Machine Learning Developments and Applications in Solid-Earth Geosciences: Fad or Future?
Abstract
After decades of low but continuing activity, applications of machine learning (ML) in solid Earth geoscience have exploded in popularity. This special collection provides a snapshot of those applications, which range from data processing to inversion and interpretation, for which ML appears particularly well suited. Inevitably, there are variations in the degree to which these methods have been developed. We hope that the progress seen in some areas will inspire efforts in others. Challenges remain, including the formidable task of how geoscience can keep pace with developments in ML while ensuring the scientific rigor that our field depends on, but with improvements in sensor technology and accelerating rates of data accumulation, the methods of ML seem poised to play an important role for the foreseeable future.
Key Points
-
Applications of machine learning (ML) in solid Earth geoscience have exploded in the past few years
-
This special collection provides a snapshot of ML applications from data processing to inversion and interpretation
-
Better integration of ML algorithms and scientific rigor is expected to further improve our understanding of the Earth
Plain Language Summary
Machine learning has been the topic that attracts massive academic attention in Solid-Earth Geosciences in the past decade. Applications of machine learning (ML), including the more conventional signal processing-based methods and the trending deep neural network-based methods, have dominated many scientific conversations. We introduce the special collection of ML applications in Solid-Earth geosciences that range from earthquake signal processing, automatic image interpretation, to joint understanding of multiple geoscience datasets. With the extraordinary efforts in ML studies, we now have a better outline of the areas where ML has contributed most significantly through efficiency and automation, and where ML has the potential to revolutionize the workflow and advance the integrated scientific understanding of the Solid-Earth processes.
1 Introduction
Machine learning (ML) has a long history in statistical signal processing and roots some of its earliest applications in time series filtering (Kolmogorov, 1939) and geostatistics (Krige, 1951). Despite significant discoveries of important methods such as Bayesian inference in the 1960s, some re-discoveries of the methods of backpropagation in the 1980s, and the invention of data-driven techniques such as support vector machines and recurrent neural networks in the 1990s, ML research and application have experienced multiple cycles of optimism and pessimism. The most recent wave of optimism started in the early 2000s when both the amount of openly available data and computing power grew exponentially. Driven by the “big-data” movement, ML methods such as support vector clustering and random forests have become widely accepted. Since the 2010, deep learning, based on large artificial neural networks, specifically convolutional neural networks (CNNs), has become the most advanced, yet practical ML system that enabled spectacular success in supervised tasks such as image classification and speech recognition. In 2016 and 2017, Google's AlphaGo and AlphaGo Zero snatched consistent wins from professional human players in the notoriously difficult game of Go, marking one of the highest achievements of reinforcement learning.

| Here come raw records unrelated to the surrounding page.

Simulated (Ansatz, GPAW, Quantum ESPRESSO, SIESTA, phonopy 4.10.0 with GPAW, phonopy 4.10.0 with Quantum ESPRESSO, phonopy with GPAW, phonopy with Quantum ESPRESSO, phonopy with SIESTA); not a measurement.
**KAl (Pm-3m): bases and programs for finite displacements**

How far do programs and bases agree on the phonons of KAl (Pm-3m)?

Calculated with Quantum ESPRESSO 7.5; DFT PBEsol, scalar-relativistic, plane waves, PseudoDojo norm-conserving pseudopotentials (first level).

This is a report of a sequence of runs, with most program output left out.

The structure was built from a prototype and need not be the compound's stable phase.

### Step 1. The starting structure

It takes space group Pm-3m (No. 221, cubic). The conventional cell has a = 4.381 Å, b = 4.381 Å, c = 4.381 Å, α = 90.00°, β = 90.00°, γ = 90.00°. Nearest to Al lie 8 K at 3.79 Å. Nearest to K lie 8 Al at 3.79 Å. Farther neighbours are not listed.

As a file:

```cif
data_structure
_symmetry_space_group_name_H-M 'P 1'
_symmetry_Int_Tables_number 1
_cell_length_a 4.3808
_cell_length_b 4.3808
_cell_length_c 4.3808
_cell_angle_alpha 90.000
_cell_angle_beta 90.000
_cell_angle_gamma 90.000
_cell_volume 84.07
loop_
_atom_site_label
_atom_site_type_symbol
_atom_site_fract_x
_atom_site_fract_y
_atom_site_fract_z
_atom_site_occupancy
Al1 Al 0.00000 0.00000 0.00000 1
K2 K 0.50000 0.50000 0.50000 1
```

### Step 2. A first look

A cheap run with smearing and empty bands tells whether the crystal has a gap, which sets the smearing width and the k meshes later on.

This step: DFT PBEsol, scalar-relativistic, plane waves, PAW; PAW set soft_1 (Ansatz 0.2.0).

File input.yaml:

Following each cycle of ML research, the number of ML applications in geosciences has gone through similar peaks and troughs, albeit with a time lag of a few years (Dramsch, 2020). While the new era of ML equips geoscientists with high-performance computing and open-source software libraries, we face unique challenges specific to the domain of solid Earth geoscience. The first challenge arises from the lack of sufficient data and corresponding labels. Unlike many commercial applications, geoscience data can rarely be crowd-sourced and labeled. The uncertain nature of geoscience exacerbates this challenge with a lower opportunity to properly benchmark the machines with ground truth. The second challenge is rooted in the general “black-box” characteristic of the machines. This decoupling between prediction and understanding undermines the confidence of the geoscientists in the learned models, calling for integration between physics-based methods and data-driven methods.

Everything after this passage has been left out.